China's Great Wall by Patrick Talty

It is probably safe to say that when many people think about China, they think of the Great Wall. I was certainly happy to gather some facts about this historic monument when I visited the site some years ago. I had been teaching at a Teachers' College in the south of China and the mid-summer vacation presented me with the opportunity to visit many sites of great antiquity, including the Great Wall. 

  I made my visit to the wall at an entry point adjacent to the outpost of Badaling. It runs through this area on a mountain ridge seventy-five kilometers north-west of China's capital, Beijing and it stands today as it was restored by the thirteen Ming emperors who ruled China from 1368 to 1644. That Dynasty restored the wall, but its construction was begun in the seventh century B.C. 

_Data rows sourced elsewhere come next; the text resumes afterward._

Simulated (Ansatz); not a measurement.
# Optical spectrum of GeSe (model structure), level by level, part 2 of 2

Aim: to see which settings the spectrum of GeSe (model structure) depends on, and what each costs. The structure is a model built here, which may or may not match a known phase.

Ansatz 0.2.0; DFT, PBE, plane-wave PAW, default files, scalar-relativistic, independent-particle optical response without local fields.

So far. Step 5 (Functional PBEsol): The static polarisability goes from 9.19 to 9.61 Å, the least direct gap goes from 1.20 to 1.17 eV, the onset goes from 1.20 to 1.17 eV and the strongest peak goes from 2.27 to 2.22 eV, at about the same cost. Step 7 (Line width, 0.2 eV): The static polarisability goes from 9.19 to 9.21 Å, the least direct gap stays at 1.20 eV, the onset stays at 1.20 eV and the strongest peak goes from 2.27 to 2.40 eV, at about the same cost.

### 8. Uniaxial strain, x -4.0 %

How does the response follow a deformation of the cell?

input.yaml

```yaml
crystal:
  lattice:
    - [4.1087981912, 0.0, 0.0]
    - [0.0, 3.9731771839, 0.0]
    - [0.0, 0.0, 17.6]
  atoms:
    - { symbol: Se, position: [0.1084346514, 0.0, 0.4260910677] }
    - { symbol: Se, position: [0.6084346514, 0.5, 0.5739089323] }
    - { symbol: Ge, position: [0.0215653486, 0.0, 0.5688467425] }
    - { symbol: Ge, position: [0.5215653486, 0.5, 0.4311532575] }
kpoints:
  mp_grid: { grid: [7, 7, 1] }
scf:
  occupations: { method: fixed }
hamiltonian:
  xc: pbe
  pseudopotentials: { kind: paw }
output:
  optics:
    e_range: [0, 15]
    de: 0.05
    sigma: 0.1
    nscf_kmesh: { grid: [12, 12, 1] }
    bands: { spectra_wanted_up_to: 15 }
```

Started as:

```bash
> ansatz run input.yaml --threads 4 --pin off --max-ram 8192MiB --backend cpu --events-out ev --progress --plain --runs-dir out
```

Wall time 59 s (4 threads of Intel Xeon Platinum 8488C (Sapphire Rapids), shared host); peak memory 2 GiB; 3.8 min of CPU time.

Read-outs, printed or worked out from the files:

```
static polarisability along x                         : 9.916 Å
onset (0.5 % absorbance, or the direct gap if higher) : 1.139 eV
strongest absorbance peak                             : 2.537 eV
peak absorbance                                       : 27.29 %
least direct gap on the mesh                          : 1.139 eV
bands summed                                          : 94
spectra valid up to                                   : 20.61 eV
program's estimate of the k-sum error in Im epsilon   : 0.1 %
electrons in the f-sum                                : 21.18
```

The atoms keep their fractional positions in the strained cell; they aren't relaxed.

After Qin Shi Huang, first emperor of the Qin (Ch'in) Dynasty brought about the unification of China in 221 B.C., he linked up the existing fortifications of the Qin, Zhao and Yan kingdoms, thus forming a continuous wall. It now starts from the Shanai Pass in the east and ends in the west at a pass called Jiayu. On the way it crosses many mountains and valleys in five of China's northern provinces and two autonomous regions to cover a distance of six thousand kilometers. 

These historical facts were ambling through my mind like a mobile, horse-drawn library; but as I walked towards the wall I was jolted back into the twentieth century by the sight and sounds of hordes of people selling memorabilia and a park-like enclosure containing a shop called "The Great Wall Souvenir Store". However, I was soon on top of the wall with other excited tourists, admiring the breath-taking views of the surrounding countryside. 

Coming from a country such as Australia (we recently celebrated two hundred years of European settlement) it was an awesome experience to stand and slowly walk along its lofty paths and to meditate on the three thousand years of history embedded there. The meditation was made more magnificent by the vision of the wall streaking off into the distance through a truly beautiful green panorama only now emerging from a mixture of mist and sunbeams.

  As I walked and climbed, I gave a thought to the hundreds of human beings who had died here so that succeeding generations of people from all over the world might walk on this Great Wall of history. I felt overpowered by the sheer weight of that history and the train of moving and tragic events that went into its gradual creation; and it struck me that the China of today is a very different country: a nation of unpredictable dynamics; a testing ground of open policies and emerging political tensions; of open windows and free economic zones and attempts to stem corruption; of student and civic demonstrations in the pursuit of greater freedoms and "more democracy"...whatever that may mean!

  As these thoughts circulated in my mind I had a vision of the Great Wall nodding its head knowingly as it watched China marching towards its destiny in the twenty-first century.

  After I descended and walked towards the bus which would take me back to Beijing I turned and took one last look at the ancient icon I had just traversed. As I mounted the steps into the bus I wondered what epic tales it could hand down if it could talk to us about the great sweep of human history in which it has played such a crucial role. 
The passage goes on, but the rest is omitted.